“Look son, everything the light touches is our kingdom.”
“Dad, why are you blocking one of my eyes?”
“Because that part belongs to the neighbours.”
Dominion is a game where you need to use your assets to develop the best kingdom in order to win. It’s not your usual property/economic game though. It’s a deck building game (DBG). Dominion is actually the grandfather of all deck building games. It is still one of the giants though and can go toe to toe with the new games any day.
Dominion was released by Rio Grande Games back in 2008. Since then it has spawned 9 expansions and won a lot of awards including the SDJ for 2009. At its core it’s a DBG where you need to buy land cards to get victory points and the person with the most victory points at the end of the game wins.
For the TL;DR version click here.
Opening the Box
Specs on the box:
Ages 13+ (it’s easy to learn but hard to master, my son was playing when he was 8 and if you don’t keep an eye on him he can sneak through and win!)
Opening the box of the base game you’re greeted by 2 rule books and around 500 cards. They are all neatly divided into their different types and each section of the insert is labelled so you can easily find the cards and put them back too.
Most deck building games, especially these days, get the cards all mixed up and if you want to sort them again it can become a bit of a mission. Sometimes you don’t want to play with an expansion, just the base game will do.
For Dominion I’ve used Mayday Games Euro sleeves. They do not fit 100%, there’s a few mm extra over the top of the card but not enough to be annoying.
It’s medieval times and you find yourself facing the big bad world with nothing but a few estates and a handful of treasure to your name. It’s up to you to build on your lands and higher the right workers so you can increase your fortune and expand your empire.
That’s the story. The names of the cards and the functions that they perform do fit in quite well. The Militia can go and harass your opponents but you can build a Moat to keep your opponents Militia at bay.
The art though, it leaves much to be desired. The cards look dated but theme is not why you play this game. You play it because it makes you think, because it’s clever.
This game has very few rules, however for someone who has never played a DBG before it can take a few rounds before they actually figure out what’s going on because your initial 2 turns don’t give you immediate responses. If fact it’s only from turn 3 or 4 that you see the effect of what you did in turn 1.
To setup the game you take out all of the treasure cards from the box and place them into separate piles, Copper, Silver and Gold. Then you do the same for the lands, Estates, Duchies and Provinces.
Now, if you’re still learning then you will setup the rest of the cards according to the recommended scenarios in the rules. If you’re past that then you will get 10 random sets of action (kingdom) cards and place them on the table.
All of these cards will form the supply, i.e. these are all of the cards that you can buy for this particular game. Deal each player 7 coppers and 3 estates to make their starting deck. Everyone will shuffle their deck and then draw 5 cards.
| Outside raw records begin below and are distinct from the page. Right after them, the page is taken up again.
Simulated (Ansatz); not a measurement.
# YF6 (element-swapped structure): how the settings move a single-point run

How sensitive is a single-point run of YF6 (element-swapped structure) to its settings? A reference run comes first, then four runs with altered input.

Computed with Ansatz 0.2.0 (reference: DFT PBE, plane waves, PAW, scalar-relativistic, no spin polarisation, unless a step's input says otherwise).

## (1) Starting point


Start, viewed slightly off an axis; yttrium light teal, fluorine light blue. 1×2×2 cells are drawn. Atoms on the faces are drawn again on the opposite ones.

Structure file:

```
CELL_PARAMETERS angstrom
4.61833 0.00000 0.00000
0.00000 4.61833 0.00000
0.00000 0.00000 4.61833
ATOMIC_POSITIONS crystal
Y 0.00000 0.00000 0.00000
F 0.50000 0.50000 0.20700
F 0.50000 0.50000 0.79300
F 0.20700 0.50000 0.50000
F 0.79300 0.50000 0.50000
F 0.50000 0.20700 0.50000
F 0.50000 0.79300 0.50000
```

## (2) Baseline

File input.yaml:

On your turns you can do 2 different things, which are entirely optional but happen in this order :
- You can play 1 action card from your hand – you don’t start the game with an action card so you will first need to buy one.
- You can buy 1 card – you have a choice of any card in the supply that you can afford so you can buy bigger treasure or lands or actions. To buy a card you play treasure cards from your hand and total their value and then purchase a card whose cost is equal or less. The new card will go into your discard pile; you don’t get to use it just yet.
When you’re done, buying and playing actions, all of the cards that you played this turn will go into your discard pile. Next you discard all of the cards that are left in your hand and then you draw 5 new cards from your deck. This is where most new players start wondering what’s going on because everything they just did went into the discard pile and they cannot see the benefit.
When you need to draw your 3rd hand of cards your initial deck will be empty. You then shuffle your discard pile into a new deck and draw 5 cards from there. So now you will start drawing the new cards that you bought and get to use them.
The action cards can do all sorts of things. If it says +1 buy then you get to buy an additional card that turn. If it says +1 Action then you get to play another action card. If it says +1 Card then you draw another card from your deck. Some of them attack other players; some give you extra money to use in that turn, others can block attacks. There are also combinations of all of these abilities.
If, for example, you have a Laboratory in your hand and it says ‘+2 Cards, +1 Action’. You play it and first draw 2 more cards. Then you can play another action. If you drew another Laboratory then you can draw another 2 cards and play a 3rd action for that round. On top of that you will still be able to buy something; with the extra cards you drew you might be able to buy the largest land cards, the Province.
The land cars are useless when you draw them. They don’t give you anything. It’s only at the end of the game were they are really worth their weight in gold. The game ends either when all of the Provinces are gone or when any 3 other piles of cards are exhausted. Then you total up the value of all of your lands you own and the person with the most is the winner.
It all sounds rather simple, and for some, boring. The beauty of the game comes with the interactions that you can build between the cards that you buy for your deck. Facing off with opponents all sharing a common pool to purchase from and seeing whose strategy will be the best. Sometimes you will want to go for speed and a fast deck. Sometimes your deck might take a while to get going.
In an average game you will play with +-15% of the cards from the box, most of which are selected at random. So the replay value is huge. It’s got a lot of depth. Setup is very simple as is packing away. Dominion ticks all the right boxes.
I actually bought this game to get my wife to play games. She has a very analytical mind and loves solving problems. She was not a gamer when I got the game and only played once, I think because I asked her too. Over about 3 or 4 months she played another 3 or 4 games and suddenly he started asking me if I would like to play!
I have to say she used to win a hell of a lot more than me, that forced me to start using cards that I’ve not considered using before. I’ve also started seriously thinking about deck building. Now I’m on the up, but I think it’s time to get an expansion.
Dominion is really good. There’s a reason why it’s won so many awards. There are lots of sites setup specifically to discuss the strategies of the games. There is even a tournament at ICON every year.
Even with a host of new DBGs available today, Dominion is still a good game and deserves space on almost any shelf.
Can I play this at a braai?
You can play this almost anywhere. We’ve played at braais and at restaurants. Once you know what you’re doing you can play a game in less than 15 minutes and feel like you’ve done something. It’s very easy to pause the game and pick up again. You can even move all of the cards and then move them back if you want to continue the game later.